I'm not arguing that increasing green energy production like wind and solar should stop. Because climate change is arguably a larger existential threat to the planet. But we do need to do a better job planning where infrastructure lands so we can mitigate habitat fragmentation. Habitat fragmentation doesn't really factor into the planning calculus at all.

1 comments

I grew up on the Great Plains, sadly there aren't many "intact" grasslands[1] at this point. Wind turbines are integrated into grain agriculture commonly these days[2], which seems mostly harmless (given that the farm roads and electrical infrastructure are already in place).

1: https://en.wikipedia.org/wiki/Tallgrass_prairie#Remnants

2: https://www.nationalgeographic.com/science/article/111219-wi...
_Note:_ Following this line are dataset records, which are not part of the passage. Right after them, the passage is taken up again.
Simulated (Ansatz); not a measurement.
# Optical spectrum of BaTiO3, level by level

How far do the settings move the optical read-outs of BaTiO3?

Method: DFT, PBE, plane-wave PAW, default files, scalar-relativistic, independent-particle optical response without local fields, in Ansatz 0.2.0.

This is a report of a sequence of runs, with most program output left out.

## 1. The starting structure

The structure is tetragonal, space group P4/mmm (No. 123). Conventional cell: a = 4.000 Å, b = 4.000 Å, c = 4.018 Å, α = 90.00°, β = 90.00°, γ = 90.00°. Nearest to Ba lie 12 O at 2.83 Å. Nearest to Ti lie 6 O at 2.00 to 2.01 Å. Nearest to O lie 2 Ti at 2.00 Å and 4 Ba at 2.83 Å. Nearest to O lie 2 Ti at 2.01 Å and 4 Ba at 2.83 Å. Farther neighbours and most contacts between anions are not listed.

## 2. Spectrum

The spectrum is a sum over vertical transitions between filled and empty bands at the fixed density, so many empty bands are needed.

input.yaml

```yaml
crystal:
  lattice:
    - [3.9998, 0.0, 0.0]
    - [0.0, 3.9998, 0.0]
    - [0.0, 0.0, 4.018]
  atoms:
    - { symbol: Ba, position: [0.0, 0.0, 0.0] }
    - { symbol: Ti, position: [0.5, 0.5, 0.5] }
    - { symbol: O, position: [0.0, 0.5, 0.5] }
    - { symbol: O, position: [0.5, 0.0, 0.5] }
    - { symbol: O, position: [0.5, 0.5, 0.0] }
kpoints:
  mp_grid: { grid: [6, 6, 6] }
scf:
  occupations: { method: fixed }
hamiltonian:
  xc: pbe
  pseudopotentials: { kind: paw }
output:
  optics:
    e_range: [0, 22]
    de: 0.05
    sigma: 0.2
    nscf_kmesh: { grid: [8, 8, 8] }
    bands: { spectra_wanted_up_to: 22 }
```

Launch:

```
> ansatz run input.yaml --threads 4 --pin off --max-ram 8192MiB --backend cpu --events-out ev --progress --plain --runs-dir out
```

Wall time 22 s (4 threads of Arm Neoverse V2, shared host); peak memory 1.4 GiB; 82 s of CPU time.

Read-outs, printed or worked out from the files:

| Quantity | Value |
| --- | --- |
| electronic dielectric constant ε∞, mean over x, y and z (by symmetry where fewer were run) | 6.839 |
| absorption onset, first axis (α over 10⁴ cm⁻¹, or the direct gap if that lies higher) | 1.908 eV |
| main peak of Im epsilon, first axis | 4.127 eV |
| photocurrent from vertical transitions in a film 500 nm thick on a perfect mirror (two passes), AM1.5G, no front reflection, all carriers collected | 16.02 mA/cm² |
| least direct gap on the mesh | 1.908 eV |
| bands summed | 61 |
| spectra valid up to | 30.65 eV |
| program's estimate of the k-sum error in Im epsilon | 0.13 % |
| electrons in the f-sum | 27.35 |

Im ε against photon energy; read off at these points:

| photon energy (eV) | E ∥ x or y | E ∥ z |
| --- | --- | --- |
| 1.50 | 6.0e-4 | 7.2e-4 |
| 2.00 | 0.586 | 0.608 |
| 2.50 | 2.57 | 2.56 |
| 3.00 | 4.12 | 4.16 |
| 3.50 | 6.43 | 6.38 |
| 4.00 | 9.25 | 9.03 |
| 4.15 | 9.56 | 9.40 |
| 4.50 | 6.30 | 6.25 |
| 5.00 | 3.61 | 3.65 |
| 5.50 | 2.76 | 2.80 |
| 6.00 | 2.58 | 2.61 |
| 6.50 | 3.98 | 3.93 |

Yes. We've lost the tall grass prairie to corn. But there are still vast portions of short and mixed-grass prairie in the southern great plains on land that was never suitable for crop production. The Texas and Oklahoma panhandle region, for instance. The only thing you can grow there is cows. These places are critical migratory habitat for grassland bird populations moving from Canada to the tropics. And even some endemic shorebirds like long-billed curlew. These same landscapes are also where most of the new wind energy development is landing. And new development is happening very quickly. Too quickly to monitor what it means for wildlife populations that are used to flat, open plains with only cattle to contend with.

If we arent careful, we'll lose the shortgrass prairie to energy development just like we lost the tallgrass prairie to corn.